Check and Wait to Delete

Next, we can check the State Machine to make sure this resource isn't invoking because of a Stack that is already destroying itself. If it is, we can exit. This is actually very nice because since we just killed the other executions, we're tying up loose ends from previous deployments by making sure that there won't be any executions running.

const wait = new Wait(this, "Wait", {
  time: WaitTime.duration(duration),
});
const wasDelete = new Choice(this, "WasDelete?")
  .when(
    Condition.stringEquals("$$.Execution.Input.Action", "Delete"),
    new Succeed(this, "DeleteSuccess")
  )
  .otherwise(wait);

As part of this, we end up Waiting the duration we set. This could be anywhere from seconds to days (up to 1 year).

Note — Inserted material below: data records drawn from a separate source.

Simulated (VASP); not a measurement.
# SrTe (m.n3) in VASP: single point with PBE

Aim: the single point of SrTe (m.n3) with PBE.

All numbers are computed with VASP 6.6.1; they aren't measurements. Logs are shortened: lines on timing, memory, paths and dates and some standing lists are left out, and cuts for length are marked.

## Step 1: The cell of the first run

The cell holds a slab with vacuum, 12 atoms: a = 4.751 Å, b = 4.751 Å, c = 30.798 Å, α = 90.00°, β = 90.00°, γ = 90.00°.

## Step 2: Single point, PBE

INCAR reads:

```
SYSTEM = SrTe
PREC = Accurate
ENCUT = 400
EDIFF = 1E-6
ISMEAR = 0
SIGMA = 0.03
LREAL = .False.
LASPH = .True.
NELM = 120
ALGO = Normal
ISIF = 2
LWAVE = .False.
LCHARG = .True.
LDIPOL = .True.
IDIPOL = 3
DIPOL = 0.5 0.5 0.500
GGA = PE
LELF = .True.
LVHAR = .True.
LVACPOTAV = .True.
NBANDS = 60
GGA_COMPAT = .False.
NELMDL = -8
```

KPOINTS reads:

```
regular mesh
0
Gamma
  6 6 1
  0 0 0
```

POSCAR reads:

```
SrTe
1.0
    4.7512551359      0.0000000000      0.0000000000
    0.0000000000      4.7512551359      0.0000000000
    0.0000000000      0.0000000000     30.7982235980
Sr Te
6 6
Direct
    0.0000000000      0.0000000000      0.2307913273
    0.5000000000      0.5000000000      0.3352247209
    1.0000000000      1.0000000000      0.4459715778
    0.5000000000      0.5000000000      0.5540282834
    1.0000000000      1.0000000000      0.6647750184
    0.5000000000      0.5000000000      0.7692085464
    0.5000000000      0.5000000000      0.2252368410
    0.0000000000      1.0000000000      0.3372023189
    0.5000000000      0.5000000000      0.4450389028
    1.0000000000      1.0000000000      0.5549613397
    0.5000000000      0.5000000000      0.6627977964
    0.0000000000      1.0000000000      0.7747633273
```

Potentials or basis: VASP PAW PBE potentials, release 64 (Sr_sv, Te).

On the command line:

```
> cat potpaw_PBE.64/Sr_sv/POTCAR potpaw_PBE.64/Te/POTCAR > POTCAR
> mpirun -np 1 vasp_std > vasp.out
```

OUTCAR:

After the Wait is over, we need to delete the stack:

const deleteStack = new CallAwsService(this, `DeleteStack`, {
  action: "deleteStack",
  iamAction: "cloudformation:DeleteStack",
  iamResources: ["*"],
  parameters: {
    "StackName.$": "$$.Execution.Input.StackName",
  },
  service: "cloudformation",
});

This is done by an AWS SDK Call cloudformation:DeleteStack.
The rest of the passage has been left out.